And Then There was Agile
Market research is not rocket science. It’d be easier if it were.
Brands need to be on their toes constantly working with consumer insights through meticulous market research. These insights act as a reference point for marketers to craft their campaigns to hit the necessary KPIs.
However, insights is the product, like potato chips. If Frito lays still had people slicing and dicing potatoes instead of machines, they’d be out of business in a heartbeat. Similarly, if one keeps conducting market research the traditional way, there is no way to get consumer insights on time. Late consumer insights is much like a plague to brands.
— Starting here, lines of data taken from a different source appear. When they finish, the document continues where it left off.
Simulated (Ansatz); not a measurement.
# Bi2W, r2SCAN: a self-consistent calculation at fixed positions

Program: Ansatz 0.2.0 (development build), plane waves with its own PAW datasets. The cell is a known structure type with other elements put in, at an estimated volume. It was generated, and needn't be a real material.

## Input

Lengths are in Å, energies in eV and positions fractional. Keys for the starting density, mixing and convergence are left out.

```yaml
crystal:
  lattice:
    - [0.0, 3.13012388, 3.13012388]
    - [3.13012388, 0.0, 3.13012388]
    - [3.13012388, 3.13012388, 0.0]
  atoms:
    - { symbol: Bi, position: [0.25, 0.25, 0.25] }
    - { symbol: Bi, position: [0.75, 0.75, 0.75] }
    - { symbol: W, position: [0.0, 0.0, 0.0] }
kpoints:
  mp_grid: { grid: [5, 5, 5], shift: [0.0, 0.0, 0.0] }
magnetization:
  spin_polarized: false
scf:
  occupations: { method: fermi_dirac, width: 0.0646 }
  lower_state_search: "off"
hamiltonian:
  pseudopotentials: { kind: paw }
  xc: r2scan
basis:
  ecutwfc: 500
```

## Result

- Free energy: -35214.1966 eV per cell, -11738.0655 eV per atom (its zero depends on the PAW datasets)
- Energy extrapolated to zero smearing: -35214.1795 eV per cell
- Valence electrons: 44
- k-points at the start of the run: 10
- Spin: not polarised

It’s time to move forward with agility.
What is Agile Market Research?
In the agile way of conducting market research,
- Technology is brought to the forefront, by automating research processes to simplify them.
- Brands can test their products, packaging, or ads, continuously, learn from the consumer-insights and take data-driven decisions.
- Researchers and marketers work in tandem with each other.
- The main study is split into smaller studies that are spread across the timeline.
- Smaller studies are carried out continuously, throughout the timeline, so that the iteration in their results can be used to iterate the campaign.
Moving Forward with Agile Market Research
Adopting agile research methodologies is not just about reorganizing workflows and processes to introduce collaboration. It’s about adopting a culture, within teams and across teams, that is rooted in adopting technology to enable continuous learning and thereby continuous improvement. It is about cross-functional collaboration, where transparency and visibility between functions are the driving forces.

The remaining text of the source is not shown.